Our readers have likely heard the statistic that the divorce rate among couples in their 50s and older is increasing. If you are 50 or older, you need to consider a number of things younger people don't have to worry about when they divorce in order to help protect your financial security as a newly-single person.
Retirement savings is a crucial consideration. You and your spouse likely have IRAs, 401(k)s and/or pensions. One or both of you may have already started collecting Social Security or military benefits. That's why it's essential that you have an experienced Florida family law attorney who can advise you on ways to ensure that you don't lose the money that you've been counting on to live comfortably during your retirement years. It may be worthwhile to hire a financial advisor as well.
You likely have less time left in the workforce, assuming that you're not already retired, than younger people do to make up for a settlement that isn't in your favor. That's why those retirement funds need to be a major focus of your divorce settlement.
Many older women who divorce haven't been in the workforce, at least full time, for many years. Therefore, getting a job at this stage of life that can support them can be extremely challenging. Your spousal support should take that factor into consideration.
On average, the household income and assets for women who divorce after 50 drop by more than 40 percent. For men, the drop in income isn't as great, but the drop in asset value is nearly the same as it is for women. That can make for a big change in lifestyle.
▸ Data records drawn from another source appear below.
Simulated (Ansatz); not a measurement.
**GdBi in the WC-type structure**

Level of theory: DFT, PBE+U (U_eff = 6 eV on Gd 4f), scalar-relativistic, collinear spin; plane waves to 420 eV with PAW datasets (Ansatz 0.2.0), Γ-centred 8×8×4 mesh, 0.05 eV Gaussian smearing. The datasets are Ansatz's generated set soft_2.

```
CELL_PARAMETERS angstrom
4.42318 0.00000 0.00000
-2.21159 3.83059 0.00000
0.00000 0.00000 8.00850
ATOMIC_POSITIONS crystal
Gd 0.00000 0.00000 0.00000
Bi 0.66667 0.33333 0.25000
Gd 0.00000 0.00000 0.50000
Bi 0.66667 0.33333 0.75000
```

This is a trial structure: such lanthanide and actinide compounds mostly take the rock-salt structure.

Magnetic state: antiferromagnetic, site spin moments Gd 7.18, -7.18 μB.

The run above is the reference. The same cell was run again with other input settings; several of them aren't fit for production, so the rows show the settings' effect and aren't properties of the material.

There are things you can do to help adjust to your new financial reality after divorce. For example:
-- Once your retirement accounts are sorted out, increase your IRA and 401(k) contributions as much as possible. If you're 50 or older, you can take advantage of the IRS's allowances for "catch-up" contributions. -- Downsize your living situation. With children grown and out of the house, many divorcing couples take this opportunity to sell their family residence and downsize to something smaller, less expensive and easier to manage.
Your Florida family law attorney can work to help you protect your financial future as you embark on this new phase of your life.